Table II shows the improvement of the reconstruction accuracy by using the VWC and SR for all illustrated curves in Fig. 6. The calculated reconstruction accuracy is a quantitative metric for the reconstruction of width and amplitude of the defects. Moreover, it considers the success of separating two defects within a defect pair (see formulas to calculate reconstruction accuracy in  [15]).

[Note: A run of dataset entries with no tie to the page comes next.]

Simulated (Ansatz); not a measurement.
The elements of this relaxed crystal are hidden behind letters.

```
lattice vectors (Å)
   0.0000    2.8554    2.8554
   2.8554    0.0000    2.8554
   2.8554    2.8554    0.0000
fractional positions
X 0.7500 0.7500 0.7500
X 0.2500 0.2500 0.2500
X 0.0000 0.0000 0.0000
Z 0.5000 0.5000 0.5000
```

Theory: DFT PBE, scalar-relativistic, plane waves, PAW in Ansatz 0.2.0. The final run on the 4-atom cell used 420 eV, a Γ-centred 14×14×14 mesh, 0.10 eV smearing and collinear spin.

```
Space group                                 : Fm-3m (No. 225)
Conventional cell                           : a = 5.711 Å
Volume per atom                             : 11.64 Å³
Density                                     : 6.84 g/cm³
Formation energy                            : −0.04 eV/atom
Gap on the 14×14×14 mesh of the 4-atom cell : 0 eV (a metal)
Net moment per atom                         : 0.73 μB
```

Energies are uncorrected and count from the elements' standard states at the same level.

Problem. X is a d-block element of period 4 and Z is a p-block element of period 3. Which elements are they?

TABLE I Chosen Regularization Parameters to Obtain the Results from Different Configurations Shown in Figs. 4–6

TABLE II Overall Reconstruction Accuracies Are Calculated as Shown in [15]. This Metric Is Used to Evaluate the Separability of Defects. Hence, the Reconstruction Accuracies Are in [0,1], Where 1 Stands for a Perfect Reconstruction and 0 Denotes That No Indication Is Given for Two Defects Within One Investigated Defect Pair

Comparing these results with the studies in  [15] where the maximum thermogram method (MT) was used, we see a huge improvement using the VW concept in transmission configuration [see almost perfect reconstruction of defects in Fig. 6(e)]. Unfortunately, we do not observe such an improvement in reflection. We suspect that the reason is that the VW concept is implemented by a local transformation which increases the SNR pixelwise such that in data exhibiting similarly high SNRs for each pixel, nondefect areas can be interpreted as defect areas by the VW algorithm. In contrast, MT extracts one thermogram without changing the spatial shape of the thermal image. These studies therefore encourage the application of the VW concept in reflection with high-power heating sources and many measurements.